Kiev has long proclaimed a strategic course on joining NATO. Indeed, each country is entitled to pick its own security system and enter into military alliances. There would be no problem with that, if it were not for one “but.” International documents expressly stipulate the principle of equal and indivisible security, which includes obligations not to strengthen one’s own security at the expense of the security of other states….
In other words, the choice of pathways towards ensuring security should not pose a threat to other states, whereas Ukraine joining NATO is a direct threat to Russia’s security.

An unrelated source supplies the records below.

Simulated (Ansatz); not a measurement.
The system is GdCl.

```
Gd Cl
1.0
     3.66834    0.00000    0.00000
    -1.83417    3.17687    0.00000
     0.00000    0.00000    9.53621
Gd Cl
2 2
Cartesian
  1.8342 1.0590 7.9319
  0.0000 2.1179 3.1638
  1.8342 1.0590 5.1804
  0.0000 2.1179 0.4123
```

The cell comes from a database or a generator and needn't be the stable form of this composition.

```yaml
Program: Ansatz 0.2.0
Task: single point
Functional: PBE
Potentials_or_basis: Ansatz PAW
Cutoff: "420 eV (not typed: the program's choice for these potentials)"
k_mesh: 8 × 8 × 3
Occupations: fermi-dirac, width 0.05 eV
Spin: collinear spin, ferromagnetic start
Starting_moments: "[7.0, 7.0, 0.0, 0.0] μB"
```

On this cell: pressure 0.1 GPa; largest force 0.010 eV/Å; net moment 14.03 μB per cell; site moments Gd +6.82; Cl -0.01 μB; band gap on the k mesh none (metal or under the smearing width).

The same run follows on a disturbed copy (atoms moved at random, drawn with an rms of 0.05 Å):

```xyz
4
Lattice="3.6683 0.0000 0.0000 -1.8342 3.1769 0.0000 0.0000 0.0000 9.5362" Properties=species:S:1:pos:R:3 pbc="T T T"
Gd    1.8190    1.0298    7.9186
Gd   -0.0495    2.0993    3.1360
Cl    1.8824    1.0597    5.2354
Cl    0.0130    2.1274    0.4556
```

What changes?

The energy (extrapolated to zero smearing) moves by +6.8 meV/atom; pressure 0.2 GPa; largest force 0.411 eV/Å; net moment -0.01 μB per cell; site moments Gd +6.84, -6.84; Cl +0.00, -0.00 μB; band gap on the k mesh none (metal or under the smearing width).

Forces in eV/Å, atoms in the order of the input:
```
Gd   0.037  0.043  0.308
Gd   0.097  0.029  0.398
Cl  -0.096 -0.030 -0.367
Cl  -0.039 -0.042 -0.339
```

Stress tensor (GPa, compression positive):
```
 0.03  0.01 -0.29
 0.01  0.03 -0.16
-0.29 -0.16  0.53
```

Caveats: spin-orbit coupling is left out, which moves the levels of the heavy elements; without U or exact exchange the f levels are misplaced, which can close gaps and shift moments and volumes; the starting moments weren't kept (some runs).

In an explainer piece, the New York Times (2/24/22) centered NATO expansion as a root cause of the war. Unfortunately, the Times omitted the critical context of NATO’s pledge not to expand, and the subsequent abandonment of that promise. This is an important context to understand the Russian view of US policies, especially so given the ample warnings from US diplomats and foreign policy experts.
The Maidan Coup of 2014
A major turning point in the US/Ukraine/Russia relationship was the 2014 violent and unconstitutional ouster of President Viktor Yanukovych, elected in 2010 in a vote heavily split between eastern and western Ukraine. His ouster came after months of protests led in part by far-right extremists (FAIR.org, 3/7/14). Weeks before his ouster, an unknown party leaked a phone call between US officials discussing who should and shouldn’t be part of the new government, and finding ways to “seal the deal.” After the ouster, a politician the officials designated as “the guy” even became prime minister.
The US involvement was part of a campaign aimed at exploiting the divisions in Ukrainian society to push the country into the US sphere of influence, pulling it out of the Russian sphere (FAIR.org, 1/28/22). In the aftermath of the overthrow, Russia illegally annexed Crimea from Ukraine, in part to secure a major naval base from the new Ukrainian government.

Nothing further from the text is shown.